Eleven civilians were killed in two early morning Israeli bombing raids on southern Lebanon.
Seven people were killed and five wounded at dawn when Israeli fighter-bombers struck a house in Ghassaniyeh south of the port of Sidon, the main city in the region.
Moments later, Israeli warplanes struck a house in the village of Kfar Tebnit, east of Sidon, killing four civilians.
Israeli jets also staged raids in the nearby village of Haruf as well as the town of Nabatiyeh.
Hizbollah says it's killed four Israeli soldiers including an officer in a pre-dawn attack in south Lebanon.
The Shi'ite group says their fighters spotted a group of enemy elite forces entering a house near the village of Hula which they then attacked.
The clashes follow the deadliest single rocket attack since the Lebanon conflict began, after a barrage of Hezbollah missiles fell on the Israeli northern border town of Kfar Giladi and it's third largest city of Haifa.
Twelve soldiers were killed when the rockets his Kfar Giladi while three people were killed and 160 wounded in the attack on Haifa.
The rockets which killed the soldiers were fired from over the border in south Lebanon.
They hit an area near a kibbutz outside Kfar Giladi in the Galilee region.
All the victims were members of a reserve infantry unit who were camping close to the kibbutz. Five soldiers were also wounded, two of them seriously.
One building collapsed in the attack on Haifa and a second building was also hit by rockets.
Israeli television broadcast pictures of the collapsed building on fire with rescuers frantically trying to free survivors from the debris with their bare hands.
Olmert calls situation grave
Hezbollah militants have fired more than 2,700 missiles at northern Israel since the start of the conflict on July 12, causing about a quarter of a million people to flee south out of rocket range.
Israeli Prime Minister Ehud Olmert, who was chairing the weekly cabinet meeting at the time of the attack on Kfar Giladi, called the incident "very grave" and vowed that "we will continue fighting as long as is necessary".
The latest deaths bring to 58 the number of soldiers who have been killed since Israel began its offensive. Most have died in combat.
Thirty-six Israeli civilians have been killed in rocket attacks since the start of the Lebanon offensive.
Israel has also accused Iran of "stoking instability in the region" and slammed Syria after the barrage.
"Hezbollah is making an enormous effort to increase Israeli losses, with the support of Syria and Iran, because it fears the UN resolution which is on the horizon," government spokesman Avi
Pazner said.
"Iran, through its proxy Hezbollah, is continuing to stoke instability in the region," Mr Pazner added, noting that Sunday had been a "very hard day for Israel."
Burning cars
Witnesses said the rockets had slammed into the Kfar Giladi area in quick succession.
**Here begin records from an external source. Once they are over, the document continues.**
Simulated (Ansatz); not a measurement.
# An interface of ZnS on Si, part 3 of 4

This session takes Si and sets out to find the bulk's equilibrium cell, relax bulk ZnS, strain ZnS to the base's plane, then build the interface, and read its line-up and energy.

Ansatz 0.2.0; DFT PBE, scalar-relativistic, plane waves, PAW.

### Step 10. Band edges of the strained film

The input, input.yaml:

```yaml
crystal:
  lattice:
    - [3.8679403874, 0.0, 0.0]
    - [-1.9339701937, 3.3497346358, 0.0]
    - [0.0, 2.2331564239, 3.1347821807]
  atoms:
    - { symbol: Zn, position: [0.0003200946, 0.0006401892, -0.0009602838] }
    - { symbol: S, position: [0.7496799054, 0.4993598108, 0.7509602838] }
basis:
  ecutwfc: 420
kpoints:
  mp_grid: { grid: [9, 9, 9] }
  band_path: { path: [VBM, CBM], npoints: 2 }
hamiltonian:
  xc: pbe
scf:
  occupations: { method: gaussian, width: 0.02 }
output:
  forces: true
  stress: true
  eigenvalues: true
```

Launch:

"A rocket landed right between those cars," said a soldier at the scene as he pointed to the burnt-out remains of vehicles.
"It's carnage," said another soldier as his colleagues scoured the ground for body parts.
Military ambulances quickly arrived on the scene after the first rockets struck and were removing the dead and wounded as more missiles fell.
Israeli television showed footage of the wounded being carried on stretchers by soldiers for evacuation by military helicopter.
The bodies of those killed were covered with sheets and laid out alongside each other near the kibbutz cemetery.
Fires caused by the rockets blazed in nearby fields as ambulances with sirens blaring came and went from the area.
Last week, Mr Olmert assured the nation that the offensive against Hezbollah in Lebanon had significantly weakened the group.
But the Shiite militia, which was created after Israel's 1982 invasion of Lebanon, has continued to fire deadly salvos into the Jewish state.
Almost 1,000 Lebanese have been killed, the vast majority of them civilians, and more than 3,000 wounded. An estimated 915,000 have been forced out of their homes.
Israel had dropped leaflets over the south on Saturday, warning it would bombard Hezbollah positions, especially in the main southern city of Sidon, which has been swelled by an influx of Lebanese trying to flee the conflict.